/ 24 June 2011

How James ‘Whitey’ Bulger kept FBI guessing

How James 'whitey' Bulger Kept Fbi Guessing

The caption under his FBI mugshot now reads: “Captured”. After a 16-year manhunt which stretched from Boston to London through Ireland, France, Italy, Thailand, Brazil and Spain, James “Whitey” Bulger, America’s most wanted homegrown fugitive has finally been apprehended.

Nicknamed “Whitey” for his receding silver white hair, Bulger has evaded the authorities in the US and Europe — as well as a string of private investigators — since his disappearance in 1995.

His flight from justice 16 years ago was all the more embarrassing for the FBI because Whitey, a former federal informant, had been tipped off by a corrupt agent that he was about to be arrested, charged with 19 murders, extortion, drug dealing and money laundering.

After years in which a string of purported sightings failed to produce any leads, the man whose life inspired Jack Nicholson’s character in Martin Scorsese’s film The Departed will at last appear in a US court.
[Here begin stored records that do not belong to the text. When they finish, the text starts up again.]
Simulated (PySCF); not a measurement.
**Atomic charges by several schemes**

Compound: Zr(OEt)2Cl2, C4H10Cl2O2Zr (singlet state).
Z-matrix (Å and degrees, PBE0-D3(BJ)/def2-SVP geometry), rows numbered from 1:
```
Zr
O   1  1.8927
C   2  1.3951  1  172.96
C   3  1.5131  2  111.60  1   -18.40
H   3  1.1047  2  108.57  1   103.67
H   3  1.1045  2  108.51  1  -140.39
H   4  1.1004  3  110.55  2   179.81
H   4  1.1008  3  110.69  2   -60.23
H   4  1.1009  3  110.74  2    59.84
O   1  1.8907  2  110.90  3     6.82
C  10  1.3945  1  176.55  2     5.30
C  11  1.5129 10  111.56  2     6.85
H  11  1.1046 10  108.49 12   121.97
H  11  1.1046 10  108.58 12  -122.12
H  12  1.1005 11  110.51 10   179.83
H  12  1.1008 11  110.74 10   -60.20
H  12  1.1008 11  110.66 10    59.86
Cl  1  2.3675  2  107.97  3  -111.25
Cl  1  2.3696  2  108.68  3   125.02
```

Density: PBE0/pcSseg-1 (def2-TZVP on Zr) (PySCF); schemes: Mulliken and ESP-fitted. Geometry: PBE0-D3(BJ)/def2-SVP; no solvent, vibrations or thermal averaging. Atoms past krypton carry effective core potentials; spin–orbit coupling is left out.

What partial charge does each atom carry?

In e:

On Monday the FBI launched a fresh appeal for information on the whereabouts of the former boss of Boston’s Irish mafia. In a change of tactic the agency targeted television adverts shown during programmes watched by mainly female viewers. The FBI — which doubled the reward for the arrest of Bulger to $2-million last year, the largest for a domestic target — focused on women in their sixties.

Bulger’s long-time girlfriend, Catherine Greig, was in that demographic, and the authorities appealed to women who may have seen her in beauty salons and dentist surgeries. A dental hygienist by trade, Greig had purportedly undergone multiple plastic surgeries, frequented beauty salons and — like Bulger — loved dogs.

The FBI bought 350 TV advertising time slots and ran a 30-second appeal, fronted by Boston-based agent Richard DesLauriers. “There is someone in the United States or elsewhere in the world who knows Catherine Greig as a neighbour, friend or co-worker,” the ad began.

Within 48 hours, the agent was proved right. How long the modern day Bonnie and Clyde have lived in Santa Monica is not known. But the details of Bulger’s life on the run could provide more embarrassment for the agency if it emerges he had been there for some time.

The Pakistani ambassador to the US recently quipped: “If Whitey Bulger can live undetected by American police for so long, why can’t Osama bin Laden live undetected by Pakistani authorities?”

Deposit-box lifeline
The last sighting of Bulger was in London in 2002, during his travels through Europe, leaving money in deposit boxes to support his time as a fugitive. The sighting in London led to Scotland Yard’s involvement in the hunt and Met detectives discovered one of his many deposit boxes in the security vaults of a bank near Piccaddilly Circus.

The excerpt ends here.